This topic describes how to create an E-MapReduce (EMR) cluster on the EMR on ECS page of the EMR console.

Prerequisites

RAM authorization is complete. For more information, see Assign roles.

Procedure

  1. Go to the EMR on ECS page.
    1. Log on to the EMR console. In the left-side navigation pane, click EMR on ECS.
    2. In the top navigation bar, select the region where you want to create a cluster and select a resource group based on your business requirements.
      • You cannot change the region of a cluster after the cluster is created.
      • By default, all resource groups in your account are displayed.
  2. On the EMR on ECS page, click Create Cluster.
  3. Configure the cluster.
    When you create the cluster, you need to configure the software, hardware, and basic information, and confirm the order for the cluster.
    Important After a cluster is created, you cannot modify its parameters except for the cluster name. Make sure that all parameters are correctly configured when you create a cluster.
    1. Configure software parameters.
      ParameterDescription
      RegionThe geographic location where the Elastic Compute Service (ECS) instances of the cluster are located.
      Business Scenario
      Note If this is the first time you create an EMR cluster after 17:00 (UTC +8) on December 19, 2022, you cannot create a Hadoop, Data Science, Presto, or ZooKeeper cluster.
      • New Data Lake: provides a big data computing cluster that allows you to analyze data in a flexible, reliable, and efficient manner.
        • Supports the data lake architecture and accelerates data queries in data lakes based on JindoFS.
        • Supports the OSS-HDFS (fully managed HDFS) service for storage, which helps you reduce O&M costs. You are charged based on actual usage of the OSS-HDFS service.

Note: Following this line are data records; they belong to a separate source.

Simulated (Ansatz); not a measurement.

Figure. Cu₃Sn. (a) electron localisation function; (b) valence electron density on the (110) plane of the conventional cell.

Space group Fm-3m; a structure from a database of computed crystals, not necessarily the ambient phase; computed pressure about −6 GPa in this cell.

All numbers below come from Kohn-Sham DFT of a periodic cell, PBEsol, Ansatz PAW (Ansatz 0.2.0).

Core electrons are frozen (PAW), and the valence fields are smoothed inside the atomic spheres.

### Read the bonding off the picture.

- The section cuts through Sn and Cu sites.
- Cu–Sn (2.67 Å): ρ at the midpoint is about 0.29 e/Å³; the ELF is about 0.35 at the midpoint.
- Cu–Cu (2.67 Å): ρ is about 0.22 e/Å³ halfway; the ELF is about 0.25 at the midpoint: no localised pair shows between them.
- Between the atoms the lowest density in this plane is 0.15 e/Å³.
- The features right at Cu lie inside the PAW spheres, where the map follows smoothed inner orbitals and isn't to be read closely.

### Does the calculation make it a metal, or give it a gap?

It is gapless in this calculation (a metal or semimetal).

        For more information, see DataLake cluster.

        In this business scenario, you can create a DataLake cluster.

      • Data Analytics: provides efficient, real-time, and flexible data analytics capabilities to meet requirements of various business scenarios, such as user profiling, recipient selection, BI reports, and business analytics. You can write data to OLAP engines such as ClickHouse and StarRocks for analysis by importing data or using external tables.

        In this business scenario, you can create an OLAP cluster.

      • Real-time Data Streaming: provides an end-to-end (E2E) real-time computing solution. Dataflow clusters incorporate Kafka, a distributed message system with high throughput and scalability, and the commercial Flink kernel provided by Apache Flink-powered Ververica. The clusters are used to resolve various E2E real-time computing issues and are widely used in real-time data ETL, and log collection and analysis scenarios. You can use one of the two components or both.

        In this business scenario, you can create a Dataflow cluster.

      • Data Service:
        • Provides a DataServing cluster that allows you to analyze data in a flexible, reliable, and efficient manner.
        • Provides semi-managed HBase clusters and can decouple computing clusters from data storage based on the OSS-HDFS (JindoFS) service.
        • Supports data caching by using JindoData to improve the read and write performance of DataServing clusters.

        In this business scenario, you can create a DataServing cluster.

      • More > Machine Learning: is used for big data and AI scenarios.
        • Provides a distributed deep learning framework.
        • Provides more than 200 typical machine learning algorithm packages.
        • Provides AutoML capabilities and more than 10 deep learning algorithms, covering scenarios such as recommendation and advertising.

        In this business scenario, you can create a Data Science cluster.

      • More > Data Lake: provides frameworks and pipelines for you to process and analyze large amounts of big data, and supports open source components such as Apache Hive, Spark, and Presto. The following types of clusters are supported:
        • Hadoop:
          • Provides a complete list of open source components that are fully compatible with the Hadoop ecosystem.
          • Supports various scenarios such as big data offline processing, real-time processing, and interactive query.
          • Supports the data lake architecture and accelerates data queries in data lakes based on JindoFS.
        • Zookeeper: provides a distributed and consistent lock service that facilitates coordination among large-scale Hadoop, HBase, and Kafka clusters.
        • Presto: is an in-memory distributed SQL engine used for interactive queries. Presto clusters support various data sources and are suitable for complex analysis of petabytes of data and cross-data source queries.
      • More > Custom Cluster: allows you to select services based on your business requirements when you create a custom cluster.
        Note We recommend that you do not deploy multiple storage services on one node group in the production environment.
      Product VersionThe version of EMR. The latest version is displayed by default.
      High Service AvailabilityThis switch is turned off by default. If you turn on the switch, multiple master nodes are created in the cluster to ensure the availability of the ResourceManager and NameNode processes.
      Optional Services (Select One At Least)The services that you can select for the cluster. You can select services based on your business requirements. The processes related to the services that you select are automatically started.
      Note The more services you select, the higher instance specifications a cluster needs to handle the services. You must select the instance type that matches the number of services you specified when you configure the hardware. Otherwise, resources may be insufficient for the cluster to run the services.
      Metadata
      • DLF Unified Metadata: Metadata is stored in Data Lake Formation (DLF).

        If you select DLF Unified Metadata, the system selects a DLF catalog for you to store metadata. If you want the metadata of different clusters to be stored in different catalogs, go to the DLF console to create data catalogs.

      • Self-managed RDS: Metadata is stored in a self-managed ApsaraDB RDS database. For more information, see Configure a self-managed ApsaraDB RDS for MySQL database.
      • Built-in MySQL: Metadata is stored in the local MySQL database of a cluster.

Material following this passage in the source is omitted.